I was actually thinking the same the other day. OWB is great, but too slow on my Classic OS4 .. and need too much memory.. Would be nice is Ibrowse could take one step further and include f.i. CSS and other stuff..
Sadly Nube the IBrowse development seems very very slow, a lot of bugs fix/features needs to be implemented, AFAIK the counter on the website say 603 to 946 (don't remember the real numbers sorry) not a lot since Dicember 2006
So imho would be better to wait progress on the OWB side or atleast on Sputnik.
No offense meant to all the hard hard working developers, but seems we have a glut of web browsers, when we need flash and java extentions.

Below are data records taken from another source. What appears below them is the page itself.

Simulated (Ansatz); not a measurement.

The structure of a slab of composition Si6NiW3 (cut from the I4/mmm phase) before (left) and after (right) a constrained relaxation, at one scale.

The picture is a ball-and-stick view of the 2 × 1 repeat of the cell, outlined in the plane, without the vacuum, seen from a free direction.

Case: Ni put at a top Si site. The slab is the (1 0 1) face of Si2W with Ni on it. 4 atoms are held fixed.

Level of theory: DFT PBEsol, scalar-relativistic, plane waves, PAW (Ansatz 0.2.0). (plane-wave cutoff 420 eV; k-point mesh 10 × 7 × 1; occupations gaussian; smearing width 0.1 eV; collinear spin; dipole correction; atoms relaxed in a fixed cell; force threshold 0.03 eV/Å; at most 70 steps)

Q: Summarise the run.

Support Amiga Fantasy cases!!! How to program: 1. Start with lots and lots of 0's. 10. Add 1's, liberally. "Details for OS 5 will be made public in the fourth quarter of 2007, ..." - Bill McEwen Whoah!!! He spoke, a bit late.
Atheist wrote: No offense meant to all the hard hard working developers, but seems we have a glut of web browsers, when we need flash and java extentions.
Work is going on behind the scenes to bring IBrowse users a better and more stable flash plugin. I somehow doubt we will ever see a flash plugin (or standalone player) on the Amiga as up to date as Adobe's latest version though .
Gnash seems to be progressing quite well these days. Still has a long way to go though. But in combination with ffmpeg it should apparently handle youtube quite well atleast.
Anybody with a serious interest in developing a plugin for IBrowse is welcome to contact me - although there is no SDK yet, the current flash plugin source code is available to those interested and we have set up a mailing list to help support plugin developers (a substitute for the docs, at the moment).
Anybody with a serious interest in developing a plugin for IBrowse is welcome to contact me - although there is no SDK yet, the current flash plugin source code is available to those interested and we have set up a mailing list to help support plugin developers (a substitute for the docs, at the moment).
I hope that someone takes you up on that offer, as Flash and Java applets are still important to have. More and more sites depend on flash, and it's not all annoying advertisements either.
What many seems to not understand is that the major obstacle to have a fully functionnal Java on Amiga is not the JVM itself (we already had many of them in the whole history of AmigaOS) but the it's the huge number of classes that comes with the language and that needs to be ported to Amiga (and more specifically all the GFX things) that was always the problem and will continue to be until someone with a huge (and I mean HUGE) amount of time, patience and knowledge decides to port it.
True. The most recent attempt is JAmiga. It has rudimentary AWT support, but the project is currently on ice. I think that the biggest barrier is that, every time discussion of getting Java on the Amiga comes up, a whole group of people say stuff like: - "it's bloated and un-Amiga-like and we shouldn't have it" - "it's not that useful for the desktop" - "it's only used for annoying little applets" - "I don't want it on my Amiga"
Most of these aren't even true, but this attitude is holding people back too. It's similar with Flash. Despite more and more webpages using it for real content (not advertisements), according to some, we shouldn't have it.
One difference though with Flash : Java is (now) open source, fully documented and specified, this is not the case with Flash which is closed source, not publically documented nor publically specified. So you have to do reverse engineering and even only if this is compatible with the EULA and your country laws...
You can actually get the Flash documentation from Adobe. Unfortunately, in order to get it, you have to agree to a license that forbids creating a player. They only want to help people writing software to create content.
But wouldn't they want to i.e. spread their software to platforms they themself won't/can't support.
Maybe it would be a nice idea to kindly ask if they'd license a player for say the Amiga derivates out there, so one could get cracking with the real dev docs and without being flamed on other Amiga platforms...
...and if Adobe wants money for the license, we could start a bounty (if the demand is inside some boundaries)?
Brainstorming...
Maybe make it a lib (i think all Amiga "clones" can use libs?)
But wouldn't they want to i.e. spread their software to platforms they themself won't/can't support.
Maybe it would be a nice idea to kindly ask if they'd license a player for say the Amiga derivates out there, so one could get cracking with the real dev docs and without being flamed on other Amiga platforms...
...and if Adobe wants money for the license, we could start a bounty (if the demand is inside some boundaries)?
Brainstorming...
Maybe make it a lib (i think all Amiga "clones" can use libs?)
That's not even necessary anymore as Adobe have just opened up the spec completely. They've removed the restrictions and anyone can download the documents.
Finding an Amiga developer with time to spare is going to be difficult though.